Historical Notes for Esperanza

by Professors Ellen Baker and Linda Gordon

"Zinctown" is a fictional place and Esperanza was not our heroine's real name, but everything else in this opera is true. Zinctown is a composite of several mining towns around Silver City in southwestern New Mexico, a mountainous region rich in gold, silver, copper, and zinc. This was once Apache land, hospitable to neither Mexican nor Anglo, but the U.S. Army defeated the Apaches in 1886 and drove them to reservations elsewhere. Thus was the area opened for intensive mining by energetic prospectors and small companies.

By World War I the precious metals were mostly gone, and profitably extracting copper and zinc demanded technology that only corporations could afford. To work these arid mountains, companies had to entice labor from Europe, Mexico, and elsewhere in the U.S. Kennecott Copper Corporation built company towns for its smelter workers and open-pit copper miners, and smaller operations, like the zinc company that employed Esperanza's husband, leased houses to their workers in other mining hamlets that crept up the sides of mountains.

The social landscape shaped mining life as much as the physical landscape did. Some jobs were "Mexican" (usually labelled "Spanish"), the others "American," and the same went for neighborhoods, schools, and the ways people socialized with one another. Segregation relegated Mexicans and Chicanos to the worst jobs at the lowest pay. And their houses and living conditions reflected Chicanos' second-class status.

Mining was one of the most dangerous jobs on earth. But miners also learned that much could be done to make it safer -- effective partner systems, frequent rest breaks, 8-hour workdays, well-built timbering, good ventilation, and equipment that minimized inhaling silica and other rock dust. Workers often fought for safety measures as well as wages and fair promotions. And in all of these battles, New Mexican miners made good use of their union, the International Union of Mine, Mill and Smelter Workers.

Mine-Mill, originally the Western Federation of Miners, had a militant and colorful history in the mountain West. Unfortunately its history also included racial exclusion, and until the 1930s it identified Mexicans as a threat ("cheap labor") rather than as potential union brothers. This began to change in the 1930s, when the leadership, influenced by the Communist Party, made anti-racism one of its organizing principles. Mine-Mill successfully began to organize Chicano miners in the Silver City area during World War II, and organized miners successfully began to challenge the injustices of the dual-wage system.

Local 890Mine-Mill earned its members' loyalty by encouraging democratic participation, developing Chicano leadership, and bringing the fight for ethnic equality out of the mines and into local businesses, schools, and voting booths. This history accounts for an important aspect of the domestic Cold War: anticommunists denouncing "red" unions like Mine-Mill utterly failed to persuade Chicano miners that their union was "un-American," much less that they were themselves dupes of Communism. Chicanos saw such attacks instead as a cover, transparent at best, for mining companies to destroy the union and thereby roll back what workers had won during the 1940s.
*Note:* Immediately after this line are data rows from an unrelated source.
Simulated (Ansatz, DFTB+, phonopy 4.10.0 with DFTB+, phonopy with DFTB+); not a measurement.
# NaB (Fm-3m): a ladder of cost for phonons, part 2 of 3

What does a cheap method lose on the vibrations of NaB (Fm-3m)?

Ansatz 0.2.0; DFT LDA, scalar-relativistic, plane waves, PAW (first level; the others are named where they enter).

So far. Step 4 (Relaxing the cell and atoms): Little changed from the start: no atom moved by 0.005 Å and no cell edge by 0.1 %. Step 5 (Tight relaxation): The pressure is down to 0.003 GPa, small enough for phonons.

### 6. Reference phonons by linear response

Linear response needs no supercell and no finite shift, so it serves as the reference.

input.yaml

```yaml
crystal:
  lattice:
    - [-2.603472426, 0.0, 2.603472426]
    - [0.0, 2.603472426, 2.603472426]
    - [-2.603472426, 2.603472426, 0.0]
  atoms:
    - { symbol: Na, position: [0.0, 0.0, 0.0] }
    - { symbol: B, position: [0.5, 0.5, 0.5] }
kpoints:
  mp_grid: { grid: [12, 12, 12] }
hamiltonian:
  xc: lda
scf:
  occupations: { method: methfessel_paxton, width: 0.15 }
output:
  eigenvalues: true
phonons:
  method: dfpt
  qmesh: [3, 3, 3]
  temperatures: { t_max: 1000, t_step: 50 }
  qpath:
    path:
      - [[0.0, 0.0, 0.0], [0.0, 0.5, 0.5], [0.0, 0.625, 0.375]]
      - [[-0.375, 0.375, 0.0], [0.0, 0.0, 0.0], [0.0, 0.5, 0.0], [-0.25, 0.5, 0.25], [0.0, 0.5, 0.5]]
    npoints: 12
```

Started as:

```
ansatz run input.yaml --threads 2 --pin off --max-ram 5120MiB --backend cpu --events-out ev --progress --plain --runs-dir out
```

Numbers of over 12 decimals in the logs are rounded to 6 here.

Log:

A critical moment arrived in September 1950. Miners struck the Empire Zinc Company in the small town of Hanover after the company had refused to maintain the partner system and confront the wage discrimination that accompanied job segregation. Both sides settled in for a long fight. In June 1951, Empire Zinc got a court injunction against "striking miners." The union men failed to come up with an alternative to their two dismal options: giving up the strike or going to jail.

But their wives had a plan. Having caucused before the fateful union meeting, several women offered to take the pickets in place of the "striking miners." Hardly any men welcomed this proposal. Only after much debate did the union men and women vote to "man" the pickets with women. This opera tells that story.

The strike and the struggle within the strike were both imbued with gender conflict. Underground mining was perhaps the most quintessentially male of all occupations: risky, arduous, demanding strength and endurance as well as skill. Its dangers made miners acutely dependent upon other miners, and men formed intense bonds with one another. This brotherhood, in fact, helped forge the union itself during the 1940s. Small wonder that men would balk at women's assuming their place on the pickets. And the threat to their authority in the household was perhaps even more acutely felt.

Particularly among families of Mexican origin, men occupied positions of ultimate authority, although they respected women's authority in their sphere -- home, children, family networks, and the church. Since mining towns offered few jobs to women, women tended to be economically dependent upon marriage. And the working conditions for miners' wives were grueling: no electricity, central heating, or running water made it that much harder to cook, wash, and care for their families.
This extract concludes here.